Why Experts are Almost Always Wrong
No one, not even the experts, really knows what’s about to happen
Every time there’s a national disaster, a gigantic event, a shooting, a breakthrough, really any news at all, you can rely on television news to find an expert. Some of them know quite a lot about what happened, what will happen, and why. But when it comes to a lot of experts, they really have no idea what they’re talking about.

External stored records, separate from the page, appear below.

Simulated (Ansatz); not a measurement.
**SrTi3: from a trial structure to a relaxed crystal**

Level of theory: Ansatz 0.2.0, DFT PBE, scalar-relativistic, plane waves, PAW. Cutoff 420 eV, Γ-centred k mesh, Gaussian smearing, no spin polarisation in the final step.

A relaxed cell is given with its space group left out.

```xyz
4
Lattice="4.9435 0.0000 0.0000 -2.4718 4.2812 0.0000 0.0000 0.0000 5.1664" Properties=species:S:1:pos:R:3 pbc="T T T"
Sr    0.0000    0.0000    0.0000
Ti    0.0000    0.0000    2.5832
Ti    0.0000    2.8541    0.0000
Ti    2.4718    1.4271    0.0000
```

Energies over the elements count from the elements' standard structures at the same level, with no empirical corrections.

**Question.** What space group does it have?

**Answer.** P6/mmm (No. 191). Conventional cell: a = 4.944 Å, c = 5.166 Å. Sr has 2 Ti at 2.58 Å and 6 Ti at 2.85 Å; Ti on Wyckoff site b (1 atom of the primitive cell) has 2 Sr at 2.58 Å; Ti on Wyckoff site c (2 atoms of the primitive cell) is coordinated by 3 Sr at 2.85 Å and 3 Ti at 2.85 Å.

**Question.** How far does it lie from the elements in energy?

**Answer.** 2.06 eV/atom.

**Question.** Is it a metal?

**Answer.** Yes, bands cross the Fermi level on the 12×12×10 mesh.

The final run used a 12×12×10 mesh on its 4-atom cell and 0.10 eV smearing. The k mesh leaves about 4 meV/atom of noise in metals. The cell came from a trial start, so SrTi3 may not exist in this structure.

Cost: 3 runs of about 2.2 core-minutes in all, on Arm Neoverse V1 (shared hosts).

Blogger Eric Barker points out that political experts’ predicitons are only slightly better than a random guess, and way worse than a statistical model. In fact, so called experts were better at predicting events outside their own field. Barker points to a study from the 1980′s, when Philip Tetlock had 284 political “experts” make about a hundred predictions. The study is summarized in the book Everything Is Obvious* Once You Know the Answer:
For each of these predictions, Tetlock insisted that the experts specify which of two outcomes they expected and also assign a probability to their prediction. He did so in a way that confident predictions scored more points when correct, but also lost more points when mistaken. With those predictions in hand, he then sat back and waited for the events themselves to play out. Twenty years later, he published his results, and what he found was striking: Although the experts performed slightly better than random guessing, they did not perform as well as even a minimally sophisticated statistical model. Even more surprisingly, the experts did slightly better when operating outside their area of expertise than within it.
Another study found that “experts” who try to predict the outcome of Supreme Court cases weren’t that much better than a computer. The world saw evidence of that in their recent decision about health care, surprising nearly every “expert” out there.
But that’s politics. Other fields should be better, right? Nope. Technology is the same way. Another scientist analyzed the accuracy of technology-trend predictions. About eighty percent of them were wrong, regardless of whether those predictions were made by experts or not.
In 2005, Tetlock wrote a book about expert prediction called “Expert Political Judgment: How Good Is It? How Can We Know?” In it, he explains that not only are experts often wrong, but they’re nearly never called out on it. The New Yorker explains:
When they’re wrong, they’re rarely held accountable, and they rarely admit it, either. They insist that they were just off on timing, or blindsided by an improbable event, or almost right, or wrong for the right reasons. They have the same repertoire of self-justifications that everyone has, and are no more inclined than anyone else to revise their beliefs about the way the world works, or ought to work, just because they made a mistake.
Tetlock points out that while we’re terrible at predictions, experts fall into two “cognitive styles” when they’re making those predictions: foxes and hedgehogs. The Huffington Post summarizes:
Foxes know many things while hedgehogs know one big thing. Being deeply knowledgeable on one subject narrows one’s focus and increases confidence, but it also blurs dissenting views until they are no longer visible, thereby transforming data collection into bias confirmation and morphing self-deception into self-assurance. The world is a messy, complex, and contingent place with countless intervening variables and confounding factors, which foxes are comfortable with but hedgehogs are not. Low scorers in Tetlock’s study were “thinkers who ‘know one big thing,’ aggressively extend the explanatory reach of that one big thing into new domains, display bristly impatience with those who ‘do not get it,’ and express considerable confidence that they are already pretty proficient forecasters.” By contrast, says Tetlock, high scorers were “thinkers who know many small things (tricks of their trade), are skeptical of grand schemes, see explanation and prediction not as deductive exercises but rather as exercises in flexible ‘ad hocery’ that require sticking together diverse sources of information, and are rather diffident about their own forecasting prowess.”
But what about the 10,000 hours technique? Did you really just spend 10,000 hours in order to have only a slightly better than random chance at predicting the outcome of your chosen field? Probably. Barker cites another book, Talent Is Overrated: What Really Separates World-Class Performers from Everybody Else:
Extensive research in a wide range of fields shows that many people not only fail to become outstandingly good at what they do, no matter how many years they spend doing it, they frequently don’t even get any better than they were when they started.
In field after field, when it came to centrally important skills—stockbrokers recommending stocks, parole officers predicting recidivism, college admissions officials judging applicants—people with lots of experience were no better at their jobs than those with very little experience.
The moral here? We really have no idea what’s going to happen, ever.